Bloomberg News

Oil Drops From One-Week High on Economic Growth Concern

March 12, 2012

Hedge funds reduced bullish bets on oil for the first time in five weeks, according to the U.S. Commodity Futures Trading Commission. Photographer: Daniel Acker/Bloomberg

Hedge funds reduced bullish bets on oil for the first time in five weeks, according to the U.S. Commodity Futures Trading Commission. Photographer: Daniel Acker/Bloomberg

Oil fell from the highest price in more than a week after exports grew more slowly than forecast in China, the world’s second-largest crude consumer, signaling an economic slowdown.

Futures in New York slid as much as 1.2 percent, erasing last week’s gain. China had its biggest trade deficit last month in at least 22 years as Europe’s sovereign debt crisis damped exports, a March 10 report by the customs bureau showed. Overseas shipments increased 18 percent, less than a median estimate of 31 percent in a Bloomberg News survey. Hedge funds reduced bullish bets on oil for the first time in five weeks, according to the U.S. Commodity Futures Trading Commission.

“It’s a risk-off day,” said Carsten Fritsch, an analyst at Commerzbank Bank AG in Frankfurt who forecasts prices will decline further. “People have focused on the Chinese export numbers today, though given last month’s imports were super- strong we’re still expecting continued strong economic activity in China.”

Crude for April delivery fell as much as $1.34 to $106.06 a barrel on the New York Mercantile Exchange. It was at $106.08 at 12:31 p.m. London time. The contract rose 82 cents to $107.40 a barrel on March 9, the highest settlement since March 1. Prices are up 7.3 percent in 2012.
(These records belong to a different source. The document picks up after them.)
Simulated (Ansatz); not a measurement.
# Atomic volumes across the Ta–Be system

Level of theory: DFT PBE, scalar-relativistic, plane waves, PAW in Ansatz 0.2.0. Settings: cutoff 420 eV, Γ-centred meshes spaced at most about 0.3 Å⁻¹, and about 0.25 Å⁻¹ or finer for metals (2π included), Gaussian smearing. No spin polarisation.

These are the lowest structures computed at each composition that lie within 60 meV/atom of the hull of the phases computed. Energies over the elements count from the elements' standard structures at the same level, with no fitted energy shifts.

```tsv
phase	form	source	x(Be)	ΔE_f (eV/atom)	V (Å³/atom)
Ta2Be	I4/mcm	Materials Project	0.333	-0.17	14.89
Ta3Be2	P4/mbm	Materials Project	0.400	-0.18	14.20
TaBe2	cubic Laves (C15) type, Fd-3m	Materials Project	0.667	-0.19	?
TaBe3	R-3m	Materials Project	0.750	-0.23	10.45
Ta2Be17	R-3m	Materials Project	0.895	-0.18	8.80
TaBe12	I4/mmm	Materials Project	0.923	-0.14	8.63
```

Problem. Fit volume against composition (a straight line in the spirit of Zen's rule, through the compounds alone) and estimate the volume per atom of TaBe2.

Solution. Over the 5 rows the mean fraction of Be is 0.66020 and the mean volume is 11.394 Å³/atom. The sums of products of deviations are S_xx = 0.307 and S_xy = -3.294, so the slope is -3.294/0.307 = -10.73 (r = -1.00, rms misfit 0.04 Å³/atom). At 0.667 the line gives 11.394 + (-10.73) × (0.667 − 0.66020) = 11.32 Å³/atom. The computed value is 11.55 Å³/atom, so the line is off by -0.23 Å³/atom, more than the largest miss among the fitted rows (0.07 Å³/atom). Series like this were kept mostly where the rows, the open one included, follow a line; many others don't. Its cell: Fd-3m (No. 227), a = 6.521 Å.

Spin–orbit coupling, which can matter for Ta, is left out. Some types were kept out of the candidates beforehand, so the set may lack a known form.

Brent oil for April settlement on the London-based ICE Futures Europe exchange lost as much as $1.43, or 1.1 percent, to $124.55 a barrel. The European benchmark contract was at a premium of $18.47 to New York-traded West Texas Intermediate grade, compared with a record $27.88 on Oct. 14.

Fibonacci Support

Oil in New York has technical support at $103.39 a barrel, according to data compiled by Bloomberg. On the weekly chart, that is the 61.8 percent Fibonacci retracement of the drop to $32.40 in December 2008 from a record high of $147.27 in July that year. Buy orders tend to be clustered near support levels.

Reports last week showed the weakest January-to-February gain in Chinese factory production since 2009 and retail sales falling below estimates. China accounted for about 11 percent of global oil demand in 2010, according to BP Plc (BP/)’s annual Statistical Review of World Energy. The U.S. consumed 21 percent.

“The data from China is a downside pressure on the oil market,” said Ken Hasegawa, a commodity-derivative sales manager at Newedge Group in Tokyo who predicts oil will trade in a range from $105 to $110 a barrel this week in New York. “The trade deficit is much bigger than expected.”

Hedge-Fund Positions

Large speculators including hedge funds cut wagers on rising oil prices as concern eased about risks tied to Iran. Net-long positions on New York crude, in futures and options, combined fell by 7.3 percent in the week ended March 6, the CFTC said in its Commitments of Traders report March 9.

Money managers raised bullish bets on Brent crude by 5,568 contracts in the week ended March 6, data from ICE Futures Europe showed. Speculative bets that prices will rise, in futures and options combined, outnumbered short positions by 132,370 lots, the London-based exchange said today in its weekly Commitment of Traders report.

U.S. President Barack Obama said March 6 that there is a “window of opportunity” for diplomacy and sanctions to compel Iran to give up any effort to develop nuclear weapons. Catherine Ashton, the European Union’s foreign policy chief, said world powers are ready to resume talks with the Persian Gulf nation.

Iran will never bow to international military threats, state television reported President Mahmoud Ahmadinejad as saying yesterday. The country is the second-largest producer after Saudi Arabia in the Organization of Petroleum Exporting Countries, which pumps about a third of the world’s crude.

IEF Holds Meeting

The global oil market is well-supplied and new discoveries are sufficient to replace depleting fields, the International Energy Forum’s secretary-general said. The worldwide oil industry needs annual investment of as much as $700 billion, Aldo Flores-Quiroga said in an interview in Kuwait today.

The International Energy Forum, consisting of a group of nations that account for more than 90 percent of global oil and gas supply and demand, will discuss oil-price volatility, renewable sources of energy and energy poverty in a two-day meeting in Kuwait that starts tomorrow. The IEF was founded in 1991 as a forum to discuss international energy security.